Ref file codecs
by Tim Silva on May 6, 2010 at 5:37:18 pm
I'm having an issue with reference file codecs. After an edit, I generate a reference file. I'm trying to get that file read on a Digital Rapids workstation to flip the file to multiple formats. While QT on that station has no trouble reading the files no matter what the format, it seems the Stream software will only read the file if the codec is DV.
I notice when I generate the ref files, sometimes the codecs are listed as DV, sometimes they're Animation, sometimes they're 601n. Do we have any control over that? How can I always make them DV?
Re: Ref file codecs by Susi Feinbein on May 17, 2010 at 6:28:00 am
"Reference" means these are not self-encoded Files. Reference files are sort of a container for the "original" media files. Open a reference file in QT player, press cmd-j, click on the "Ressources"-Tab. Now you'll see all the associated files. Therefore the codec listed by a mediaplayer like QT Player is not the codec of the reference file but the codec of the (first?) associated file.
Given that M100 can mix different codecs, reference files generated by M100 can also contain different codecs. If you want a file with a specific codec:
1. use only one codec for capturing and rendering. And export "by-reference"
2. choose a codec of your choice in M100-codec-settings and export "self-contained"
Re: Ref file codecs by Floh Peters on May 17, 2010 at 9:13:04 am
[Susi Feinbein]"2. choose a codec of your choice in M100-codec-settings and export "self-contained""

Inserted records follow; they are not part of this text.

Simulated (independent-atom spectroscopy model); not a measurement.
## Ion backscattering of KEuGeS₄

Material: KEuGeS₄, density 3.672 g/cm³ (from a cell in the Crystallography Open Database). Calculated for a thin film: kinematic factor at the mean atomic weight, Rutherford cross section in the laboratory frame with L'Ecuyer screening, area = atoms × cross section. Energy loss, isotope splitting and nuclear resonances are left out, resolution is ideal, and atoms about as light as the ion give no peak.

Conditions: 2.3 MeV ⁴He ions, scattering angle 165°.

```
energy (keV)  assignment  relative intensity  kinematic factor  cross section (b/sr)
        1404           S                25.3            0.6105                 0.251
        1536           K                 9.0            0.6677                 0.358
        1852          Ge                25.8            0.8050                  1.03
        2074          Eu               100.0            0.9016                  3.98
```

Self-contained files can contain - like by reference files - mixed codecs, since they are pretty similar. While a by reference file refers back to the original media files, a self contained export copies (data-wise) the parts from the referring quicktimes into a single file, but without recompression. It keeps the original compression of your source files and copies the used parts into a new QuickTime file.
The only way to make sure your exported file contains only one codec is to do a Quicktime export, using a codec of your choice. Luckily this is pretty fast these days.